In order for parents to receive an emergency check, they must call the state child support program at 877-225-7077. The SDU staff will verify the parents' information, a check will be cut and it will be in the mail within 48 hours of the initial telephone call.
Second, Ryan ordered the Department of Public Aid to again contact 350,000 Illinois businesses to make sure they are providing the SDU with correct, complete information so the SDU can issue these child support checks.
These businesses were last notified of the changes they must make last week.
Businesses were initially notified six weeks ago about the changes they would have to make in the way they process child support payments.
Ryan said the overwhelming majority of businesses have complied with the changes.
Third, Ryan sent Public Aid personnel into 9 counties who have not complied with the agency's requests to link their child support systems with the SDU or to cooperate with the federally-mandated system. These clerks have had more than a year to prepare for the change to the SDU.

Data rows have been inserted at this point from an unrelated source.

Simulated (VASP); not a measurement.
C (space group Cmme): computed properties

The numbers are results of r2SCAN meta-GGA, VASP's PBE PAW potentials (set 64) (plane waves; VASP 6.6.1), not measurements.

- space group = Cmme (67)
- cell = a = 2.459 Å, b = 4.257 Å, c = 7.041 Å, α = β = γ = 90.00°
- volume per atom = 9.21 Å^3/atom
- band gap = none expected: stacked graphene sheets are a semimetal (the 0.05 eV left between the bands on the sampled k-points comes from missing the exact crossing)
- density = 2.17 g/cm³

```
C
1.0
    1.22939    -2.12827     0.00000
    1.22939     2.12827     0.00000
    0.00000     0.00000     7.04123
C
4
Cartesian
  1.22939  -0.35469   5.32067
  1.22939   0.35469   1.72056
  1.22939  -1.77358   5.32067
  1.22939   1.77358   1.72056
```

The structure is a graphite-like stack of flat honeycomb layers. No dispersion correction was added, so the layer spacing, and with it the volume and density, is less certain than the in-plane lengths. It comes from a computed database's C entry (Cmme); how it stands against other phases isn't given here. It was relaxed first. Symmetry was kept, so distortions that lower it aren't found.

Earlier this year, all of the circuit clerks agreed that they would help implement the new system and would not hold up any child support checks that were mistakenly sent to them instead of to the SDU. Public Aid supplied the counties with computers and software designed to help them track the status of child support payments for their residents once the SDU started operating.
"We're taking these steps to ensure that parents and children get their checks on time. I'm confident, and Director Patla is confident, that all of these problems will be corrected soon," Ryan said. "We have a lot of confidence in the SDU. Our confidence is based on the fact that more than 55,000 checks have been successfully processed the SDU and delivered since October 1.
"The steps we're taking today will help needy parents and children, and will make sure that the SDU works more efficiently in the future."